Posted: Thu Jun 04, 2020 6:52 pm
by kpeter
On Sunday I leave for the Marble Mountains. As near as I can tell, there are no reservations or permits required. If someone else knows something, please chime in.

My plan is to drive nonstop to the Lovers Camp trailhead, minimizing any social interaction. (I might need gas on the way back.) The campground there is closed, but the best recon I have shows a paved road all the way and no snow, and trailheads in Klamath National Forest are open. So I am presuming I can enter just by signing in at a register at the trailhead. No one answers the phones at the Klamath headquarters or the Fort Jones regional office, so a lot of this depends on guesswork and the fact that in the past no reservations or formal permits were required.

From Lovers Camp I plan to hike to the Marble Valley and spend a day there exploring and taking in the Sky High Lakes. That area seems to be the most scenic and the most popular. After that I could could use advice from anyone who has been to the area.
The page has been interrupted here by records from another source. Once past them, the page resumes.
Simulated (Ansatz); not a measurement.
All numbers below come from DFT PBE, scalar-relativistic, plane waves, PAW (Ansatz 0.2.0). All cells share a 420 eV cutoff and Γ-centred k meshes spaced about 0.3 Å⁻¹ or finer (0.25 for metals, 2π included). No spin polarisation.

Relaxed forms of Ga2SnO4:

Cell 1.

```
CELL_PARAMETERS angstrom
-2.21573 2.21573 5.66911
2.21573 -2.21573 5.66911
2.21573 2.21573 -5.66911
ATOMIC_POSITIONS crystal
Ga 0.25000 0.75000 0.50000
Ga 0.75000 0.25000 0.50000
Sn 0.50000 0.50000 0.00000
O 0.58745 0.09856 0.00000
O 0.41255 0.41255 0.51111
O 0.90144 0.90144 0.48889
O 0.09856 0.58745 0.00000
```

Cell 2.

I plan on 6 days. There is snow on the north approaches to the PCT that goes along the Marble Rim (meaning I will have to figure out how to pick my way over snow to get from Marble Valley up in elevation to the ridge upon which the PCT runs, but I will take traction and ice axe just in case.) There seems to be no snow on the PCT there (which is a few feet over the ridge on the south facing slope. ) If I can reach it safely, that will permit me to go north (west) or south (east) or both, time permitting.

I could go north to see Spirit, Burney, and eventually maybe Cuddihy Lakes. That would exhaust my time.

I could go south to see Summit, Smith, and Campbell lakes.

I don't think I will have time to do both of these routes, especially if it takes time to labor over the snow to get up to the PCT.

I am convinced from my intel that the Marble Valley and Sky High Lakes are the crown jewels of this area. What I can't decide is whether to aim to go north or south from that location for my additional exploration. Going south would enable me to return via Red Rock Valley, making something of a loop out of it.

Also, what advice do any Marble Mountain people have on stream crossings? The Marble Valley involves no crossings, but coming back via Red Rock Valley would mean crossing Red Rock Creek and Canyon Creek.

I'm pretty excited about this trip. A genuine new adventure into terra ingognita, from my perspective.

Re: Planning my first Marble Mountains Trip

Posted: Sat Jun 06, 2020 6:41 pm
by Ikan Mas
I've made a couple week-long trips to the Marbles. Having grew up in Southern Oregon, its familiar ground and makes for easy, enjoyable backpacking. I have been out to Spirit Lake and wasn't impressed. Summit, Campbell, and Cliff are much nicer and there is a lot of choice on where to camp between Campbell and Cliff. Better access for fishing at the southern lakes as well. Campbell has brown trout, which makes it interesting.

When you are in the Sky High Basin, make sure you go up to the Marble Gap for the view. Its pretty sweet and worth the detour.

Re: Planning my first Marble Mountains Trip

Posted: Sat Jun 06, 2020 8:39 pm
by kpeter
Thanks Ikan! That is exactly what I needed to know.

The trip is delayed a day. It looks like it will snow a little and be cold tomorrow, warming up on Monday.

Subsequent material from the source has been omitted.